How mortgage overpayments work
A repayment mortgage has two moving parts: interest on the outstanding loan and capital repayment. The lender calculates your normal monthly payment so the balance reaches zero at the end of the term.
When you overpay, the extra money goes straight against the balance. That means the next month's interest is charged on a smaller loan, so more of the normal payment goes to capital. The effect compounds quietly until the final years disappear.
Why the ERC check matters
Many fixed-rate mortgages allow penalty-free overpayments up to a percentage of the outstanding balance each year. In the UK this is often 10%, but your actual lender terms may differ.
The calculator treats 10% as a planning guardrail and shows how much of that annual allowance your monthly overpayment uses. Staying under the cap keeps the model focused on clean interest savings rather than penalty maths.
How to read the year table
The schedule under the scenarios is the practical part: it shows each year of the mortgage, the standard balance, the balance with your overpayment, and the cumulative interest saved to that point.

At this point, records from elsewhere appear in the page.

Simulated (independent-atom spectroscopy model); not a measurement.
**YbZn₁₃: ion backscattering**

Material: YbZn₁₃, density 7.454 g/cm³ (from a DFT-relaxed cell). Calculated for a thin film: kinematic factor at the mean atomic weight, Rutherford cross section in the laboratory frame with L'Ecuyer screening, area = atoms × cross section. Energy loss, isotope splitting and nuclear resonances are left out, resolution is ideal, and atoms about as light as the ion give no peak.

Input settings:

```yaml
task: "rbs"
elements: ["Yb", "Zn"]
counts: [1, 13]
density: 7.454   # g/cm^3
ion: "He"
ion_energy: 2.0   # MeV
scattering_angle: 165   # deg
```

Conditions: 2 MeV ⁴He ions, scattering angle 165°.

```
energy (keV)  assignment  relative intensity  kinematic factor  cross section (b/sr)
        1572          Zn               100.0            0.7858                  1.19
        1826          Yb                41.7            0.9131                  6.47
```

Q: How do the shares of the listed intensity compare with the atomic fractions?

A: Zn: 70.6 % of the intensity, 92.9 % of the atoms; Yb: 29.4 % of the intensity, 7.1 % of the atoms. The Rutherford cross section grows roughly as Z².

If the overpayment column reaches zero before the standard balance, that is the period of life you have bought back. It is not a forecast of house value; it is a debt-clearing map.
What this does not decide
Overpaying is a guaranteed return equal to your mortgage rate after any fees or penalties. Investing may beat that, but it comes with market risk and timing risk.
Use this page to quantify the debt side first. Once you know the guaranteed saving and the years removed, you can compare that against your investment plan with clearer eyes.